Usage

Character Encoding Translator can be used as a GUI application, a Console application, or an API.

Note: In the examples that appear below, the Character Encoding Translator JAR is referred to without a version number. Released JARs will always contain the version number as part of the filename.


GUI application

To launch Character Encoding Translator as a GUI application, simply double-click the JAR (if you have the *.jar extension registered to open with the JRE), or run the following from a command line:

java -jar cetrans.jar

On initialization, the Character Encoding Translator GUI will pre-select the platform encoding (JRE-dependent) as the source encoding and "UTF-8" as the target encoding (seen Screenshots below).
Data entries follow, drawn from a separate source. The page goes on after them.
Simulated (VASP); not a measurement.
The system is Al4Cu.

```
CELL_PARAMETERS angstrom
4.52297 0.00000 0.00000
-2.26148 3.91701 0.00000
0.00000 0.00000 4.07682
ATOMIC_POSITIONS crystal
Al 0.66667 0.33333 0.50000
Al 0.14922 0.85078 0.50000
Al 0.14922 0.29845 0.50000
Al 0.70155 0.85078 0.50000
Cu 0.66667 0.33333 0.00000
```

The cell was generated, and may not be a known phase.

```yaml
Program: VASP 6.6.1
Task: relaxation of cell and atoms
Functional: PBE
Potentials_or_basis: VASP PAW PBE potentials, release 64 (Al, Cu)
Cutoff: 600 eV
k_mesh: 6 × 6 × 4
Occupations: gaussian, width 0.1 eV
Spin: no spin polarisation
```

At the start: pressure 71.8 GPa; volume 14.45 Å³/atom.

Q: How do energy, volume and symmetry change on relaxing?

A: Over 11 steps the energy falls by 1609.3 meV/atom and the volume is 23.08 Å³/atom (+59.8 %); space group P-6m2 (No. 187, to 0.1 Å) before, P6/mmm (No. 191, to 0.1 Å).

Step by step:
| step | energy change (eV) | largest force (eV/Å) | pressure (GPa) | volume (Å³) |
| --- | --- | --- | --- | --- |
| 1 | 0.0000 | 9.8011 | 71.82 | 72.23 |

Once the application window is initialized, select the input (source) and output (target) filenames. Then click the Translate to: button to perform the translation.

Optionally, select the "Replace unmappable characters with XML character references" checkbox to force Character Encoding Translator to use XML character entity reference replacements for characters that cannot be encoded in the target character encoding.

For example, the ISO-8859-1 character set has no representation for the Euro currency symbol (€). Attempting to translate a source file containing this character would normally cause the translation to fail. However, if "Replace unmappable characters with XML character references" is selected, the Euro character will be ignored and its XML character entity reference ("€") will be written to the target file instead.

Screenshots

MacOS
MacOS
Windows
Windows

Console application

To launch Character Encoding Translator as a console application, provide command-line arguments when running the JAR, as follows:

java -jar cetrans.jar [-xmlcharref] source-filename source-encoding target-filename target-encoding

The -xmlcharref flag is optional; all other arguments are required.

If translation is successful, the console application exits with status 0 (zero). Any failure will cause the console application to exit with a non-zero status.

Examples

Translate an input file from US-ASCII encoding to UTF-8 encoding:

java -jar cetrans.jar in.txt US-ASCII out.txt UTF-8

Translate an input file from UTF-8 encoding to ISO-8859-1 encoding, replacing any unmappable characters with their XML character references in the output file:

java -jar cetrans.jar -xmlcharref in.txt UTF-8 out.txt ISO-8859-1

API usage

Character Encoding Translator uses the net.ninthtest.nio.charset.CharsetTranslator class to perform character encoding translations.

This class can be used from within other applications as long as the cetrans.jar archive is on the application's CLASSPATH.

Examples

Translate an input file from US-ASCII encoding to UTF-8 encoding:

CharsetTranslator translator = new CharsetTranslator("US-ASCII", "UTF-8");

InputStream in = new FileInputStream("in.txt");
OutputStream out = new FileOutputStream("out.txt");

try {
    translator.translate(in, out);
} catch (IOException ex) {
    // handle IOException
} finally {
    out.close();
    in.close();
}

Translate an input file from UTF-8 encoding to ISO-8859-1 encoding, replacing any unmappable characters with their XML character references in the output file:

CharsetTranslator translator = new CharsetTranslator("UTF-8", "ISO-8859-1");
translator.useXMLCharRefReplacement(true);

InputStream in = new FileInputStream("in.txt");
OutputStream out = new FileOutputStream("out.txt");

try {
    translator.translate(in, out);
} catch (IOException ex) {
    // handle IOException
} finally {
    out.close();
    in.close();
}